I’m curious what sorts of things would you like to drop from a CS degree, and add to a computer engineering degree?



It's mostly what I'd add.

To me, software engineering is about creating larger-scale software that adequately meets the need, and doing so as efficiently as possible - which is not to say that it's efficient. When there's six steps in the communication path between the need and the programmer, how do you minimize the amount of time the programmer is implementing the wrong thing? This is a far bigger problem than choice of language or algorithm, but I doubt you'll ever find it in a CS curriculum. I might even say it's the fundamental problem of software engineering - or perhaps of software engineering management.

Along those lines, they should teach clarity of writing technical information, and ability to read less-than-stellar technical information.

"That adequately meets the need" - that's not perfection. How do you evaluate and triage bugs? How do you manage the bug list? For that matter, how do you even know what bugs you have? Testing strategy should be part of a software engineering curriculum.

Working with a version control system. They might get that in a CS degree, but probably around the edges and by accident. For a software engineering degree, they should get it in some depth and on purpose.

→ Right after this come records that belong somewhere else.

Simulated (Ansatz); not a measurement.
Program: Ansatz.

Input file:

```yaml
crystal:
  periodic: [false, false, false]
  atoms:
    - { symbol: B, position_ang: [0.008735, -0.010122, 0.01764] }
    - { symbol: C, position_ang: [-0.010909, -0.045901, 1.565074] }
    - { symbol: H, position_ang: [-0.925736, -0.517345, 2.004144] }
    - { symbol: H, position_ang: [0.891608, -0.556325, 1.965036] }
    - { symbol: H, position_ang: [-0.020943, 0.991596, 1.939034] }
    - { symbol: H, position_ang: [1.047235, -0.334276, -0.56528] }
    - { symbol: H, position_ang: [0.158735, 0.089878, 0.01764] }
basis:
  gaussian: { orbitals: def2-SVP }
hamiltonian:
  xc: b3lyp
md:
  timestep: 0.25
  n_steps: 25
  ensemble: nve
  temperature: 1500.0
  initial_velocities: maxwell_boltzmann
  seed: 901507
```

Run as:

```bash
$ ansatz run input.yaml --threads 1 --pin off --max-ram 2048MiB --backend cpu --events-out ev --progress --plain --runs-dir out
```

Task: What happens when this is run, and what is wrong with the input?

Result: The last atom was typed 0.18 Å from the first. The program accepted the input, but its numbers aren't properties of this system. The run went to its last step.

I don't know what I'd cut to make room for that kind of thing. But I think that kind of thing needs to be there for an actual software engineering degree.


> a rigorous mathematical education is useful for any analytical profession

This is already the case with classical engineering degrees. The majority of undergraduate engineering coursework is science, calculus, or some form of applied mathematics specific to the discipline you're majoring in.